This is how we date now

We no longer see the point of commitment. Simply because we see no point to it. They’ve always said there are so many fishes in the sea, but never before has the sea of fishes right at our fingertips on Tinder, Grindr, Dattch, OkCupid, pick a choice! We can order up a human being in the same way we choose our dinner from Pizza.be. We think intimacy lies in a perfectly-executed strings of emoji. We think effort is a “good morning” text. We say romance is dead, but maybe it is. Romance as the modern age defines is by putting the phone down long enough to look into each other’s eyes at dinner, paying attention fully to what each other has to say. Or maybe what is worse, romance is still there, only now we don’t know anymore how it looks like.

When we finally choose to commit, we are still one eye wandering at the options. We want the beautiful cut of filet mignon, but we’re too busy eyeing the mediocre buffet. Because today, we have choice! But have you ever given a thought that maybe our choices are killing us? We always think to have choices means something. We think the more chances we have, the better it is. Due to this plenty of choices available to us now, we no longer understand what satisfaction looks, sounds, and feels like. We are standing right one foot out the door, where there are plenty other options await. We don’t see who’s right in front of our eyes asking to be loved, because no one is. We long for something that we still want to believe that somehow it exists. Yet, we are looking for new thrill, the next jolt of excitement, the instant gratification.

How can we be expected to stick something out, to love someone even when it’s not easy to love them? We can always bail. Leave. Because the limitless world is still there in front of us offering myriad of choices.

Open up Instagram, see the lives of others. The life that we think we would like to have. See the places we’re not traveling to. See the lives we’re not living. See the people we’re not dating. We bombard ourselves with stimuli, input, more input, and plenty more of them. Yet, we wonder why we’re miserable. We wonder why we’re dissatisfied. We wonder why nothing lasts and everything feels hopeless. Because we simply no longer see our lives for what they are. Instead of what they aren’t.

At the same time we live in the world with unspoken rules that everyone has to follow. When we like someone don’t text them first. We can’t tell them bluntly that we like them and the reason that makes them special in our eyes. No, we can’t do that, because it will ruin all the romance. When someone texts you back after 3 hours, then don’t text them back even though your phone is right in your hand when you receive the messages. We don’t text back instantly after a date that went very well because you will look so cheap and clingy. This unspoken dating rules are so complicated that sometimes I feel it’s way easier to finish my master thesis than going out on a date.
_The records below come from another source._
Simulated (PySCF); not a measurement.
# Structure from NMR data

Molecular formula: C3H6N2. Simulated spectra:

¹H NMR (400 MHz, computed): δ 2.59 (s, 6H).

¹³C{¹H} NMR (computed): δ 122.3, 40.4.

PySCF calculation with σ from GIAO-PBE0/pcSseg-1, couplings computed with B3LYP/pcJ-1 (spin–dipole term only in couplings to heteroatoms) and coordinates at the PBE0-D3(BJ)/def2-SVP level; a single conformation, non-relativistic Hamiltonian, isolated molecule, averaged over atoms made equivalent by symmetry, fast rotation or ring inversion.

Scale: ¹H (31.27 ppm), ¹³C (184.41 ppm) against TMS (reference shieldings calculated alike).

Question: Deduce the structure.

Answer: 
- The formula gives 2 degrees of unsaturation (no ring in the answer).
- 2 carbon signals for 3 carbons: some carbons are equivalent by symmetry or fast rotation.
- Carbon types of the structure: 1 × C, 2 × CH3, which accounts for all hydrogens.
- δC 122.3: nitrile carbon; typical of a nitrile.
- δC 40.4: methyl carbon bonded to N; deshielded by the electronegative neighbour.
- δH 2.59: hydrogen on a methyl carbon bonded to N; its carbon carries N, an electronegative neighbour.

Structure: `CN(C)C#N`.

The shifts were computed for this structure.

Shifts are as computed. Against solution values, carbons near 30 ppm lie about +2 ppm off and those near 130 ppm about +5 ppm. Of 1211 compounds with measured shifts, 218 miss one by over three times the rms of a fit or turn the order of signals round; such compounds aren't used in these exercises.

Let’s say we are lucky enough to find it. Say we find that person we love and who loves us back. Commitment came, intimacy follows. “I love you.” Then quickly, we live it for others. We tell people we hardly know that we’re in a relationship on Facebook. We throw our pictures up on Instagram. Telling the world that we’ve become “we”. We try to polish it to make it seems shiny and perfect. We don’t share the 3 a.m fight, the reddened eyes, the tear-strained bedsheets. We don’t write status updates about how their love for us shines in a light on where we don’t even know how to love ourselves. This is what we share. Shiny pictures. Happy couple. Love is perfect.

The next thing is we see the other’s happiness, shiny couples, and we start comparing. Soon, we find ourselves to be in despair. We will make ourselves miserable until we get what we think we want.

So, we break up. We break up because we’re not good enough, our lives aren’t good enough, our relationship has never been good enough. We swipe more and just a bit more on Tinder. We order someone up to our door just like we order a pizza. And all the cycles start again. Emoji, “Good morning” text, intimacy, putting down the phone, couple selfie, happy couple projection, comparing, and another comparing.

We ask ourselves, “What’s wrong?”. “This isn’t working, but I don’t know why.” “I need something more.”

We worry so much about settling, because all we know settling is less shiny, accustomed life is boring and not Facebook-worthy. What is settling? We don’t know, but so fucking sure we don’t want it. If it’s not perfect, it’s settling. If it’s not glittery filtered love, it’s settling. If it’s not Instagram-able, it’s settling.

We want phone calls, we want to see a face we love absent of the blue dim of phone screen. We want slowness, we want simplicity, we want a life that doesn’t need the validation of likes, favorites, comments, neither upvotes. We want the true connection, we long for them. We want a love that builds, not a love that gets discarded for the next hit. We want to come home to people, we want to lay our heads down next to them at the end of the day. This is what we want, we know it… But maybe we just forget how to get there.

Because this is the way we date now. This is not how we love…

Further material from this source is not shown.